Wednesday, May 5, 2010

Learning How to Say "No"

There are a lot of reasons people find it difficult to say no when asked a favor: they are nice and want to accommodate the person making the request if possible (no matter how well they know the person); they are seeking recognition and a higher profile and believe that saying yes is a way to get it; they are too polite to say no when they really want to say no; they want to be liked or at least they don’t want to be disliked; they find it easier to say yes than to open up a potential argument or injured feelings by saying no.

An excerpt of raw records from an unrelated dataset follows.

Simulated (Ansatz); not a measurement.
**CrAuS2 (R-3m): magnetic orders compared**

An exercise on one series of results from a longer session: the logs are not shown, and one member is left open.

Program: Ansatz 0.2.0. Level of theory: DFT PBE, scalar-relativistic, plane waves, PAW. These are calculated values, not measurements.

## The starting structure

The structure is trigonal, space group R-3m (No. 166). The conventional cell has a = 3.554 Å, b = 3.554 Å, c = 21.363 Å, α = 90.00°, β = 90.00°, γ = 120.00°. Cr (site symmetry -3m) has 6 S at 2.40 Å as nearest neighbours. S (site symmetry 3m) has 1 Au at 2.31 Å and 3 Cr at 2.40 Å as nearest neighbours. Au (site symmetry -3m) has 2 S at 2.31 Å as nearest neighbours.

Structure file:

I could go on, I’m sure. This week one of the guys on my son’s floor in the dormitory had a laptop crisis – his was apparently broken (although how you “break” a laptop, short of dropping it, is beyond me). I don’t know if he asked to borrow the computer of any of the other fellows on the floor, but the one who said “yes” was my son. When I spoke to him yesterday afternoon, he told me that someone was using it, and he said he hoped nothing happened to it. I suggested to my son that if he was worried about it (and I was a bit concerned myself), he should go to the kid and “Just say you have two take-home exams that you need to get started on that you hadn’t thought of when you said yes.”

I wasn’t sure whether he was comfortable with this partial truth – he does have two take-home exams, but was not ready to start working on them – and I don’t know what he ended up saying to his neighbor. But not much later he had the laptop back. I was definitely relieved that it was back in his possession; but equally I was proud that he spoke up for himself to get it.